Patriots show way: pay less, get more

NFL: Teams are showing more restraint in their off-season spending, pointing to the Super Bowl champions as an example of how to build a winner.

Pro Football

April 14, 2002|By Ken Murray | Ken Murray,SUN STAFF

Less is more in the NFL these days. Pay less, get more, especially in free agency.

The New England Patriots showed how last off-season. They visited every yard sale and bargain basement, spent a combined $2.7 million on 20 free agents and laughed all the way to New Orleans, where they won the 36th Super Bowl.

Who could have guessed then that second-tier free agents like Antowain Smith, David Patten, Marc Edwards, Mike Vrabel and Anthony Pleasant would help put the Patriots over the top?

Inspired by a weak free-agent class and New England's conservative lead, NFL teams appear more restrained in their off-season spending and more intent on keeping their own players.

Three players have gotten signing bonuses of $10 million or more (Dallas' Larry Allen and Denver's Rod Smith received contract extensions, Indianapolis' Tarik Glenn carried the franchise tag) - and all three stayed with their old teams.

The next three highest signing bonuses - all for $7 million - went to players who stayed home. The highest bonus awarded to a player who jumped teams went to running back Warrick Dunn, who left the Tampa Bay Buccaneers for the Atlanta Falcons for a $6.5 million bonus.

Keeping players at home isn't the only developing trend. A more prudent approach has replaced the extravagant spending of the past, as well.

"For a while, we were escalating out of control," said Ravens coach Brian Billick, "to where fewer and fewer players were taking up a larger percentage of the cap. No matter how good the player, it's hard to justify a single player being worth six, seven, eight other players."

Which teams have made the biggest strides this off-season?

The Cleveland Browns plugged three major holes with defensive end Kenard Lang, strong safety Robert Griffith and middle linebacker Ernie Holmes. The Minnesota Vikings' rookie coach, Mike Tice, has overhauled his porous defense. The Miami Dolphins finally got a running game by trading for Ricky Williams.

The Patriots? They've gone back to the bargain basement. Here's a look at the league's new divisions going into Saturday's draft.

AFC East

Miami made the biggest single move in the division by trading for Williams, and the Dolphins gave quarterback Jay Fielder a new contract, too. But they lost two defensive ends to Minnesota.

The New York Jets lost four starters on defense in a cap purge. They signed cornerback Aaron Beasley and rehabilitated linebacker Sam Cowart (Achilles' tendon) to cap-friendly deals. But their best move was retaining tackle Jason Fabini.

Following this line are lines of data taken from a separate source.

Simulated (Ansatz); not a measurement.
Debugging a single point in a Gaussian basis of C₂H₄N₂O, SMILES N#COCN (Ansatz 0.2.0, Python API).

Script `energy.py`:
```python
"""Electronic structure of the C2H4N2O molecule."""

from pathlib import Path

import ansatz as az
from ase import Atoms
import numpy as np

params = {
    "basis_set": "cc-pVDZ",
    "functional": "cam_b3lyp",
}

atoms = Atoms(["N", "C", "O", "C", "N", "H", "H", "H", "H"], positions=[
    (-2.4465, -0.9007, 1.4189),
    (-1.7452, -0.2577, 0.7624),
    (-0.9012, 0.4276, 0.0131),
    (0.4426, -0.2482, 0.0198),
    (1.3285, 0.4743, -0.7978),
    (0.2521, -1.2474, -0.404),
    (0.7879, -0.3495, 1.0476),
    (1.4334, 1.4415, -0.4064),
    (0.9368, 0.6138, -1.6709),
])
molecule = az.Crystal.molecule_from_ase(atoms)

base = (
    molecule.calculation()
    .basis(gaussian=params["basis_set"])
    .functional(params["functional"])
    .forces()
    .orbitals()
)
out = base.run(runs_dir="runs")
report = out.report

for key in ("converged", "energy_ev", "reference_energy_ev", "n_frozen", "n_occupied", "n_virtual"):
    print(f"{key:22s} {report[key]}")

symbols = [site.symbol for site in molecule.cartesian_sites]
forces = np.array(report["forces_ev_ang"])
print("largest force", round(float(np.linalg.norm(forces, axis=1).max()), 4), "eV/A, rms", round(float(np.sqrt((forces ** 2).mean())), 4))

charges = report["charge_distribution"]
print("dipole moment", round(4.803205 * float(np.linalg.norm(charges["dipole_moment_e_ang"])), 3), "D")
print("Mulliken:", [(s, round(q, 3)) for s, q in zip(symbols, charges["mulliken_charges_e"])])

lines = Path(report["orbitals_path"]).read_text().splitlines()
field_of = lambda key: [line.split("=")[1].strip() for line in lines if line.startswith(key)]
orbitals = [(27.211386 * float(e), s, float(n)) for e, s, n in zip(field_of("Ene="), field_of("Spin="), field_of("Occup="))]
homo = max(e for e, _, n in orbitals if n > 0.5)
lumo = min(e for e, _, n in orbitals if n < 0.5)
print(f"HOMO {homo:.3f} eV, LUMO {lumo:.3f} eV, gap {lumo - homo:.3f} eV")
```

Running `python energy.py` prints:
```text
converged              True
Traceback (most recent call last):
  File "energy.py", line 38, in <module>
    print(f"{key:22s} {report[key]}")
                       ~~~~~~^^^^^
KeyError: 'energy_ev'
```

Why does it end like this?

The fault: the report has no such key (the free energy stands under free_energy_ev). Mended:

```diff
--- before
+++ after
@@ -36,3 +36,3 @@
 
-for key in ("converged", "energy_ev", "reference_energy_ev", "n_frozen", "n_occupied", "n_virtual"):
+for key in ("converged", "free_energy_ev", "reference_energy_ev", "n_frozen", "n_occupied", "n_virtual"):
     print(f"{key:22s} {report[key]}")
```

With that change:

Hoping lightning strikes twice, the Patriots signed two tight ends, including injury-prone Cam Cleeland, and 6-foot-4 receiver Donald Hayes.

AFC North

The bad news for the Ravens is that while they've had to gut their roster, everyone else in the division is buffing up. Cleveland suffered no serious losses and improved its defense. The Browns still need a running back and another receiver, but they appear on the right track.

The Pittsburgh Steelers were on the verge of re-signing Holmes when they opted for outside linebacker James Farrior of the Jets. Pittsburgh also declined to match Houston's offer for kicker Kris Brown and signed Todd Peterson.

AFC South

The Jacksonville Jaguars and Tennessee Titans have been hamstrung with cap woes. The Jaguars have signed five players to NFL minimum contracts in an unimpeded dive to the bottom of the league. The Titans have brought in only safety Lance Schulters, to whom they did not give a signing bonus.

The Indianapolis Colts look like the class of the division. They added wide-out Qadry Ismail to Peyton Manning's passing game, and they replaced Burris with Chicago cornerback Walt Harris. But the Colts took a big hit in the offensive line when they lost guard Steve McKinney to the Texans.

Houston outbid several teams for linebacker Kailee Wong.

AFC West

This division has two new coaches (Bill Callahan in Oakland and Marty Schottenheimer in San Diego) and its share of suspect signings. The Denver Broncos gave Ravens reserve defensive tackle Lional Dalton a seven-year, $22 million contract despite the fact that he rarely makes plays. Schottenheimer took two players from his old team, the Washington Redskins, in center Cory Raymer and tight end Stephen Alexander.

Oakland improved its run defense with tackle John Parrella and linebacker Bill Romanowski. Kansas City could surprise in the division after signing wide receiver Johnnie Morton and trading for left tackle Willie Roaf.

NFC East

The New York Giants are the only team besides the Ravens not to sign an unrestricted free agent from another team. The Dallas Cowboys gambled a $6 million signing bonus on defensive tackle La'Roi Glover, who is not strong against the run. Between Glover, Allen and safety Darren Woodson, they spent $23 million in signing bonuses.